Comment by const_cast
1 day ago
IMO utf8 isn't a highly specific format, it's universal for text. Every ascii string you'd write in C or C++ or whatever is already utf8.
So that means that for 99% of scenarios, the difference between char[] and a proper utf8 string is none. They have the same data representation and memory layout.
The problem comes in when people start using string like they use string in PHP. They just use it to store random bytes or other binary data.
This makes no sense with the string type. String is text, but now we don't have text. That's a problem.
We should use byte[] or something for this instead of string. That's an abuse of string. I don't think allowing strings to not be text is too constraining - that's what a string is!
The approach you are advocating is the approach that was abandoned, for good reasons, in the Unix filesystem in the 70s and in Perl in the 80s.
One of the great advances of Unix was that you don't need separate handling for binary data and text data; they are stored in the same kind of file and can be contained in the same kinds of strings (except, sadly, in C). Occasionally you need to do some kind of text-specific processing where you care, but the rest of the time you can keep all your code 8-bit clean so that it can handle any data safely.
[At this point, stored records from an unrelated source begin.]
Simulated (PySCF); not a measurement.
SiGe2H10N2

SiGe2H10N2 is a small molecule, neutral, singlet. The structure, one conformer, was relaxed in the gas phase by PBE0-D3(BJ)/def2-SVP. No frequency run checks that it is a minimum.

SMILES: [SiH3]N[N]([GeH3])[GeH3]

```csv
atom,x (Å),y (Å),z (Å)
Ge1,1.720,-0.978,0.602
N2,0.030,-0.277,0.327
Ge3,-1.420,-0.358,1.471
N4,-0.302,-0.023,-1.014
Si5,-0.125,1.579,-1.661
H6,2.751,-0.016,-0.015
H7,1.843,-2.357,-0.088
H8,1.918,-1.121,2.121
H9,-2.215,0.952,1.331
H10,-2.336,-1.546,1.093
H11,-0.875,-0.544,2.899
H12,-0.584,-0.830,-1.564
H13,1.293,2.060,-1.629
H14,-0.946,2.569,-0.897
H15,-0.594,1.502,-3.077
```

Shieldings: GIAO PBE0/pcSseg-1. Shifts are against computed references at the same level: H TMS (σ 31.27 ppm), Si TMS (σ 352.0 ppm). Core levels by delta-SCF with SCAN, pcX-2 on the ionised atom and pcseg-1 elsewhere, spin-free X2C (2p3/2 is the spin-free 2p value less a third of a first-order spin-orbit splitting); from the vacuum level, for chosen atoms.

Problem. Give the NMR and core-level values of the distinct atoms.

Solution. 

Languages that have adopted the approach you advocate, such as Python, frequently have bugs like exception tracebacks they can't print (because stdout is set to ASCII) or filenames they can't open when they're passed in on the command line (because they aren't valid UTF-8).
As I demonstrated in https://news.ycombinator.com/item?id=44991638, it's easy to run into this problem in, for example, Rust.
Not all text is UTF-8, and there are real world contexts (e.g. Windows) where this matters a lot.
Yes, Windows text is broken in its own special way.
We can try to shove it into objects that work on other text but this won't work in edge cases.
Like if I take text on Linux and try to write a Windows file with that text, it's broken. And vice versa.
Go let's you do the broken thing. In Rust or even using libraries in most languages, you cant. You have to specifically convert between them.
That's why I mean when I say "storing random binary data as text". Sure, Windows almost UTF16 abomination is kind of text, but not really. Its its own thing. That requires a different type of string OR converting it to a normal string.
Even on Linux, you can't have '/' in a filename, or ':' on macOS. And this is without getting into issues related to the null byte in strings. Having a separate Path object that represents a filename or path + filename makes sense, because on every platform there are idiosyncratic requirements surrounding paths.
It maybe legacy cruft downstream of poorly thought out design decisions at the system/OS level, but we're stuck with it. And a language that doesn't provide the tooling necessary to muddle through this mess safely isn't a serious platform to build on, IMHO.
There is room for languages that explicitly make the tradeoff of being easy to use (e.g. a unified string type) at the cost of not handling many real world edge cases correctly. But these should not be used for serious things like backup systems where edge cases result in lost data. Go is making the tradeoff for language simplicity, while being marketed and positioned as a serious language for writing serious programs, which it is not.